After visiting Milan last year, I really wanted to go back to Italy and explore other cities, particularly Rome, Florence, and Venice. The latter had always been at the top of my mother’s bucket list and so after hours of flight searches and price comparisons, I was able to tack on a week in Italy to our Amsterdam trip.
How to Get Around in Venice
To get to Venice from Amsterdam, I booked a flight with Transavia, KLM’s budget airline. My hard limit for intra-European flights is $100 because once you add on all the additional transportation (bus, train, taxi, etc.), it doesn’t look like a great deal anymore. Amsterdam to Verona was $97. A bit too close to the limit for my liking but since this was a bucket list destination, I booked it anyway. From Verona, we took the train to Venice for €9.
Transportation within Venice itself is pretty simple: you walk or you take a boat (either vaporetti, traghetti, or the crazy-expensive gondolas). We bought a 3-day vaporetto pass on site and relied on Google Maps for walking navigation. Little-known fact: if you are under 30 years old, you can get a discount for the vaporetto pass. They’ll also give you a letter for discounts at various attractions. I was used to seeing discounts for under-25s and/or EU citizens so this was a nice surprise.
Where to Stay in Venice
We stayed in a 2-bedroom Airbnb in the San Polo district – a perfect location since almost all of the sights were a 20-minute walk away. Additionally, there was a vaporetto stop two minutes away where we could travel up and down the Grand Canal.
Communication
Since I knew that Venice was a maze to navigate, I loaded up my Always Online Wireless pre-paid SIM with 1GB of data for the week.
Venice Itinerary
Day 1: Amsterdam – Verona – Venezia
As mentioned earlier, we flew from Amsterdam to Verona on Transavia. Although Transavia’s website indicated that only one piece of carry-on was allowed, we saw several passengers with the classic carry-on + personal item combo. This infuriated my mother who had gone through great pain trying to fit her purse into her roller much to my amusement (my personal item is a packable backpack that I simply turn into a ball and shove into my backpack when required).

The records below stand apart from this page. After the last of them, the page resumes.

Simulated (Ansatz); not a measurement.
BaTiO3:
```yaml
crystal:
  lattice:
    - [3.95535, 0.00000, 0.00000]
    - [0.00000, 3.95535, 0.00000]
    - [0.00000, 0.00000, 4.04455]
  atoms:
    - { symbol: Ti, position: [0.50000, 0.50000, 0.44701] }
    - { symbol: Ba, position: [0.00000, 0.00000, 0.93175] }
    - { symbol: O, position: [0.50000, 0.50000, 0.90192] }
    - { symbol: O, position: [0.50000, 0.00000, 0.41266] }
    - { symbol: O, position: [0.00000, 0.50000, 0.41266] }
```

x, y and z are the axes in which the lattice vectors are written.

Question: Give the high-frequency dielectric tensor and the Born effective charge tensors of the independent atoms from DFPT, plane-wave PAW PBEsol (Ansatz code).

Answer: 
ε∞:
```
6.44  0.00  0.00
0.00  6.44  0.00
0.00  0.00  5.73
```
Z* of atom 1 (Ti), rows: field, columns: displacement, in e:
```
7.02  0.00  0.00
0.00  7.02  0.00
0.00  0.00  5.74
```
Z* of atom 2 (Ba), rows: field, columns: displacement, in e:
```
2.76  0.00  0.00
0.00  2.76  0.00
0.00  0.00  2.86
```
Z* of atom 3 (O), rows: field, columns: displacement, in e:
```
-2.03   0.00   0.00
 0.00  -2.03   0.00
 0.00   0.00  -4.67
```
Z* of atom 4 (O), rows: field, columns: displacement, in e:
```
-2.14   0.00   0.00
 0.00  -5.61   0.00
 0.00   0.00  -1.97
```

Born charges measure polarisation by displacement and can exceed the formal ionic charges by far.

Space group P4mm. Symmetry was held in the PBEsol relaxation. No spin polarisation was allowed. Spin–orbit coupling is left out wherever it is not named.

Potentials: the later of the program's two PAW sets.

The flight was uneventful. We landed at Valerio Catullo Airport, a tiny airport just outside of Verona. The airport is so small that there are no jet bridges. We had to take a bus on the tarmac to the exit. Thanks to the Schengen agreement, there was no need to go through immigration so we jumped on the Aerobus which connects the airport to the Porta Nuova train station in Verona. The journey takes 15 minutes and costs €6.
At the train station, using the self-serve ticket machine was pretty straightforward and there were no hobos hanging around the machines to grab people’s change like in Milan. Our arrival in Verona was timed perfectly as the next train leaving for Venice was within half an hour so we didn’t hang around for too long. Just enough time to contact our Airbnb host to let her know at what time we’d be arriving.
In Venice, the first shock was the paid bathrooms at the train station. It was hilarious seeing tourists stand in front of the turnstiles, pondering whether they should pay or hold it in. Once the shock wore off, we paid the €1 fee to take care of business.
Exiting the train station, the first thing I saw was the San Simeone Piccolo church with its green metallic dome. With the late afternoon sun peeking through the clouds, the calm waters of the Grand Canal, and the church across the canal; I felt like I had stepped into a movie set. The last time I felt such a strong feeling after arriving in a country was in Iceland two years ago. Venice boded well.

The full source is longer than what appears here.